DNV GL will assess the feasibility of hydrogen transportation options across SGI-operated 1,800km of high pressure regional and national network

Grey metal Technological tubes and pipelines with arrows and Hydrogen signs. Close-up. Petrochemical industry. Oil refinery and gas processing plant.

SGI aims to fully decarbonise gas network in Italy. (Credit: DNV GL)

DNV GL has been commissioned by gas network operator Società Gasdotti Italia (SGI) to undertake a feasibility study on switching Italy’s gas network from natural gas to renewable gases including hydrogen.

The study will focus on assessing the potential of hydrogen transportation options across the SGI-operated 1,800km of high pressure regional and national network.

Based on the study, SGI plans to identify suitable sections of its gas network to transfer blended mixtures of natural gas and hydrogen.

SGI aims to fully decarbonise Italian gas network

The SGI’s study aims to assess the if and how 100% hydrogen can be safely carried across the network and forms a part of its wider ambition to fully decarbonise the Italian gas network.
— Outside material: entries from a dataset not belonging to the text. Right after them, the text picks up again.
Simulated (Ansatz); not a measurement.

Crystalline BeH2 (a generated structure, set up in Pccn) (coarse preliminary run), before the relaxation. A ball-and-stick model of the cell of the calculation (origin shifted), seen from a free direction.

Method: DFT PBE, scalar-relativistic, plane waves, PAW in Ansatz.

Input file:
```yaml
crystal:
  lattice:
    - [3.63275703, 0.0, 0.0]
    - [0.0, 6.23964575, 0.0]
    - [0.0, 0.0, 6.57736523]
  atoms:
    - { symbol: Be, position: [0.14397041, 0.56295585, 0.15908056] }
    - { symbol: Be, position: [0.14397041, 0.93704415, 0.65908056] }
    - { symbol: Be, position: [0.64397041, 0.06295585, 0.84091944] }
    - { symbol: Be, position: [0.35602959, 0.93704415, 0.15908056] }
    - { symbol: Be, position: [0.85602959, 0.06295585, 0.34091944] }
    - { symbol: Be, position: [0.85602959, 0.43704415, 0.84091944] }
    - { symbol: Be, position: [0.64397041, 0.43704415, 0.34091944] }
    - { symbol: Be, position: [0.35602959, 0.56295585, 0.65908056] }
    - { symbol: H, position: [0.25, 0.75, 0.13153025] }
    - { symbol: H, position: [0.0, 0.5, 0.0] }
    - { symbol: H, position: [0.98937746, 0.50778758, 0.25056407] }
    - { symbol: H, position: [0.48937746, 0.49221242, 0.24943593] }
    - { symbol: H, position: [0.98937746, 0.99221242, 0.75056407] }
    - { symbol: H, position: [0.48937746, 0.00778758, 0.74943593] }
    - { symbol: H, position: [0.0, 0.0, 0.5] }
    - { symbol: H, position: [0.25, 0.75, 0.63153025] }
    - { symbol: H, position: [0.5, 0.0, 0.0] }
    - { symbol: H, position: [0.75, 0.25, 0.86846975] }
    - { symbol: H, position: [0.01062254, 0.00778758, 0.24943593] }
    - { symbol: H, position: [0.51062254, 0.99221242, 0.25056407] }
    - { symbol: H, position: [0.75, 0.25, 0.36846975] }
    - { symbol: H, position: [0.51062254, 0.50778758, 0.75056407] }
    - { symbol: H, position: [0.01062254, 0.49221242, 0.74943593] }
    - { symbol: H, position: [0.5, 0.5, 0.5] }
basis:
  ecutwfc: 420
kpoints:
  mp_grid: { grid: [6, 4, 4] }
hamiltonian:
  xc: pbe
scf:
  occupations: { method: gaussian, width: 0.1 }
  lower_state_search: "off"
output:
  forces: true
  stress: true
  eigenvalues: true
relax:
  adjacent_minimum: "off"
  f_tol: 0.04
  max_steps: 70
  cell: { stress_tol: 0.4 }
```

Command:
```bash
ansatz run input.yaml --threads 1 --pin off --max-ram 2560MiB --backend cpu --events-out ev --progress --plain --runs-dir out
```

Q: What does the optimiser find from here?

DNV GL said that the SGI study is associated with the Italian Integrated National Energy and Climate Plan, which intends to increase the sustainability of the existing networks using hydrogen while exploiting the natural gas infrastructure.

According to the company, switching gas networks to hydrogen from natural gas would reduce the cost for energy providers as it allows them to continue using the infrastructure.

SGI CEO Federico Frassi said: “SGI is convinced that hydrogen will play a key role in delivering the European decarbonization goals. However, the opportunity offered by a well-established gas transmission system to decarbonize hard to abate sectors, must be demonstrated.

“We see growing biomethane volumes in our network and will soon start injecting synthetic renewable gas.

“These initiatives will prove the role that renewable gases and the whole gas system can play in a new, sustainable energy value chain.”

In July this year, DNV GL has launched a consortium to develop the technology required for a gradual transition from natural gas to hydrogen as a fuel in industrial production processes.